Monday, November 1
BART: Good for Car Drivers
As usual in the SF Bay Area, public transit's importance is measured in terms of benefits to automobile drivers (as in, "Will BART get the other people off this road so I can get to work faster?"). Bay Bridge traffic, for example, would queue at a walking pace as far away as Rodeo, Pleasant Hill, and Hayward if BART service suddenly vanished. This is according to a UC Berkeley report that underlines BART's congestion-mitigating effects. Antitransit motorists should take note from this report that even they benefit from the existence of public transit--that other people voluntarily board high-capacity vehicles instead of driving their own car (or involuntarily do so if they cannot drive because of finances, disability, or lack of license).
That said, opponents of tomorrow's BART seismic retrofit parcel tax ballot measure say that people from outside the BART district use the service, too, and only users, including the outsiders, should pay for the retrofit. The opponents had better be certain they won't have to drive corridors like 24 after the Big One, but they nevertheless have a point. Should BART draw repair funds exclusively from riders or exclusively from SF-Alameda-CoCo residents?

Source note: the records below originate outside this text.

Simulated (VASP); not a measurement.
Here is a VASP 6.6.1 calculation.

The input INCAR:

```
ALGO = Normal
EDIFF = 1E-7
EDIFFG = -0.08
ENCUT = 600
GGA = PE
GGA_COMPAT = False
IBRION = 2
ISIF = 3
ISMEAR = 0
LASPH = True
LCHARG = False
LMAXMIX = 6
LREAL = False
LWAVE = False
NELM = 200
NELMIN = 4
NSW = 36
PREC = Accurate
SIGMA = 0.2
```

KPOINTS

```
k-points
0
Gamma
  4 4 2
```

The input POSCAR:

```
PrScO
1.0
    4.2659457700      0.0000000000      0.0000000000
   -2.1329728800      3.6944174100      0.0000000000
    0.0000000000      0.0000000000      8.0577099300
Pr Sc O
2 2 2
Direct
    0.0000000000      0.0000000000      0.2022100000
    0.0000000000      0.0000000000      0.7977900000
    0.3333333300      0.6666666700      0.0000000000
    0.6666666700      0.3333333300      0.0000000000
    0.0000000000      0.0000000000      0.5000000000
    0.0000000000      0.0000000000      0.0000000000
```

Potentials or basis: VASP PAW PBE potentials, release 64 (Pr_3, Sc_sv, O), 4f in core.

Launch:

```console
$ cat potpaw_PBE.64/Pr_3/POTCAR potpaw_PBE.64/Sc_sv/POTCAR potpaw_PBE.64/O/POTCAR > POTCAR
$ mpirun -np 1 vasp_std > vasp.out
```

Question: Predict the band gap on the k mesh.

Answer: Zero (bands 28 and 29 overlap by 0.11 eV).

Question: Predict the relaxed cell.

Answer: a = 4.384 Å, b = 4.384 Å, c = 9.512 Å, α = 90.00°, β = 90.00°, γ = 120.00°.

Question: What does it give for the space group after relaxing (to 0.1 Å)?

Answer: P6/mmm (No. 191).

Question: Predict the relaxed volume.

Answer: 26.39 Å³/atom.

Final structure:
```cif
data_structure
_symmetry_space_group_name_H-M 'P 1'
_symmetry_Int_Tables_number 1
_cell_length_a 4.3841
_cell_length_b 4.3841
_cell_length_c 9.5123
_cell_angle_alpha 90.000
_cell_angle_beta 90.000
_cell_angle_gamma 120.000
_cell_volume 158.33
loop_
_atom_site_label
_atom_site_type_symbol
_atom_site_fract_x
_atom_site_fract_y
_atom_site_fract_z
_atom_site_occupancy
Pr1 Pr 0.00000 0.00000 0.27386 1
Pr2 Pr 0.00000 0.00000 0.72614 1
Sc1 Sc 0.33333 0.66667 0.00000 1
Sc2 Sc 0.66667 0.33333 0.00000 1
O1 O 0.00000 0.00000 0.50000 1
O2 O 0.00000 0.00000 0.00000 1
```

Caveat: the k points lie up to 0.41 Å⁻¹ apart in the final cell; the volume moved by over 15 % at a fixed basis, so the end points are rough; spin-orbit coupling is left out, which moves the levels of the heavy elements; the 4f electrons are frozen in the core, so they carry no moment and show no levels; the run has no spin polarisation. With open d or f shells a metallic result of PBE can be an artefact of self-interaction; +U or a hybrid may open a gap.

Such is the choice they give, and it's too either-or. Who benefits from BART? Citizens of the BART district, as a whole, and BART riders. Hence, they should probably all pay. BART should consider instituting both a parcel tax and the No-on-AA campaign's suggested surcharge (not a flat fee but as a percentage of distance traveled on the system). Wouldn't that be fair?
Still, BART district voters should remember when voting tomorrow that the Bay Area will be in serious trouble if no one makes a move. Better, then, to say yes on AA than wait for an unspecified "someone else" to take action on the problem.